Cele was addressing members of the media and the Phoenix community on Thursday amidst growing reports of racial tensions between Indians and Africans in the area in the wake of reports of racially motivated violence.
Violence has engulfed the predominantly Indian community as armed community members have taken it upon themselves to defend the community, blockading entrance points and reportedly refusing black Africans from entering the township.
There have also been numerous unconfirmed reports of members of the community of Indian descent allegedly stopping cars driven by Africans to racially profile them, and in some cases, allegedly shoot them and burn their vehicles.
However, Cele was at pains on Thursday to downplay the reports of simmering racial tensions between the two race groups in the areas, insisting that the police’s main focus in the Phoenix was criminality.
This despite Cele on Wednesday having visited the area and told the media that the problem of the standoff between Africans and Indian South Africans in Phoenix needed to be stopped.
“People have lost their lives. We have lost 15 people here (and) police will have to work on that. People that murder people will have to be arrested. There can be no compromise.
“Those who were killed are still in the mortuary around here, and their families are being prevented from coming to identify their loved ones. Those are the things that we need to correct,” he said during Wednesday evening’s visit to Phoenix.
However, on Thursday Cele said that the element of racism in the area was only secondary to criminality.
“We are running criminality in this community. I refuse to completely take the situation here as a racial situation and pardon criminality because if it were (a) racial situation, yes, many people coming from Zwelisha died, but they were very much comrades in stealing.
“There are people that raided these shops from Phoenix. There are people that raided these shops from these other communities, your Zwelisha and Bambayi.
“They have been comrades there in stealing. For me, the domination here would be criminality. If there is that element of racism, it would be secondary to criminality. We are running criminality in this community,” Cele said.
Action SA President Herman Mashaba said that the declaration of a State of Emergency in eThekwini was a drastic but necessary step to fight the runaway criminality in the area whilst avoiding a wholesale limitation of residents' rights across KZN.
“Recently, the community of Phoenix was reported as a war zone with dead bodies, armed community militia and the torching of cars in streets. On social media, there are reports of videos showing bodies scattered on the streets of Phoenix – the authenticity of which is unverified.
“Equally concerning are the growing reports of racial tensions among community members in the city. According to reports, communities are allegedly targeting specific racial groups in alleged pre-emptive protection of their properties. These racialised tensions have spilt over onto social media, further stoking the fires of abhorrent racism,” Mashaba said.

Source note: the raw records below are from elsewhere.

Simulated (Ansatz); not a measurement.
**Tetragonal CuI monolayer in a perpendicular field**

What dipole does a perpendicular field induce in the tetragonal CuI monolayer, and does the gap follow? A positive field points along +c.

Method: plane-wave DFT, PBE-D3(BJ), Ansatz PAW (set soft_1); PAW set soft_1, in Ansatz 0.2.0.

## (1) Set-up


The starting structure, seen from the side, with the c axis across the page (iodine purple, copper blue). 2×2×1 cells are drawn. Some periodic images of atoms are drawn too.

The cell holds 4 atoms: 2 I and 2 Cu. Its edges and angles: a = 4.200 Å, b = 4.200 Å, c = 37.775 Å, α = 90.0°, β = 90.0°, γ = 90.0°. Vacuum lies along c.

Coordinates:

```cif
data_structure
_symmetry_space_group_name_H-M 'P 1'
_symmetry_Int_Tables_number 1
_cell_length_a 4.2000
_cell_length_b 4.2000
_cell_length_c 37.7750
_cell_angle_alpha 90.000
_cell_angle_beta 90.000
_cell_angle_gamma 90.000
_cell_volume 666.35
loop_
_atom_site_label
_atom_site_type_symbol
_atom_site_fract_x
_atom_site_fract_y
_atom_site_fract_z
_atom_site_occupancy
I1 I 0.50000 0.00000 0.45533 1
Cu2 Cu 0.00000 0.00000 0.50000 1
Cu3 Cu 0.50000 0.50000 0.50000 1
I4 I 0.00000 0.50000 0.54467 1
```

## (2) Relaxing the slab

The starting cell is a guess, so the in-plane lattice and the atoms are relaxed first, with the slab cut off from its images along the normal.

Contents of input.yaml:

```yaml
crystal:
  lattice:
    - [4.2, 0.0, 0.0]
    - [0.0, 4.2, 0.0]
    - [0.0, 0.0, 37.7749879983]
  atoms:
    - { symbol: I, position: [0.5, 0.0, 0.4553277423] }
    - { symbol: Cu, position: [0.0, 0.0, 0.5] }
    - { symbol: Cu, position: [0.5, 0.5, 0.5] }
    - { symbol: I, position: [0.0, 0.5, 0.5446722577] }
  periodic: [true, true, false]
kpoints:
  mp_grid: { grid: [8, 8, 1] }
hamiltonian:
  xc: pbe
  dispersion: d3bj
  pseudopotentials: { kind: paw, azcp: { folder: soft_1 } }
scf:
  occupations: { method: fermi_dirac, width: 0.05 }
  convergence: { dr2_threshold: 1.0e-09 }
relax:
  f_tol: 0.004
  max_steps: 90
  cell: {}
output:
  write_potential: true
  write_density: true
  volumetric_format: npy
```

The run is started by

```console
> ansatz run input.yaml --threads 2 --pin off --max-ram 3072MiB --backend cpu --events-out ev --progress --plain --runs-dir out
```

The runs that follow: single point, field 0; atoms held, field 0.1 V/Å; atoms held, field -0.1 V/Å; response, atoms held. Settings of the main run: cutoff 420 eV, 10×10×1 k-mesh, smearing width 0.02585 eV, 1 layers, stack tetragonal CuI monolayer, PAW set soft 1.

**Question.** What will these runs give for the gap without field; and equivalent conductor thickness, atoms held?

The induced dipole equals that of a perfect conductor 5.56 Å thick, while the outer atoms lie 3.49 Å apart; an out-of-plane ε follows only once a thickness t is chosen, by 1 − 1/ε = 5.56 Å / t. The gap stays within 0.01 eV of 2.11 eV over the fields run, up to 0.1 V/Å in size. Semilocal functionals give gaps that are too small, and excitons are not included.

Thulani Zulu, Coordinator of the Xubera KZN Solutions, said cordial and harmonious race relations between the different races in the country were significant for the progression of South African society.
“For as long as we are living under one roof, we will always be intertwined, and we will always depend on each other. This inequality with racial dynamics around it, which is in South Africa, is already showing that people end up moving from their places to other areas to steal because they are actually trying to survive,” Zulu said.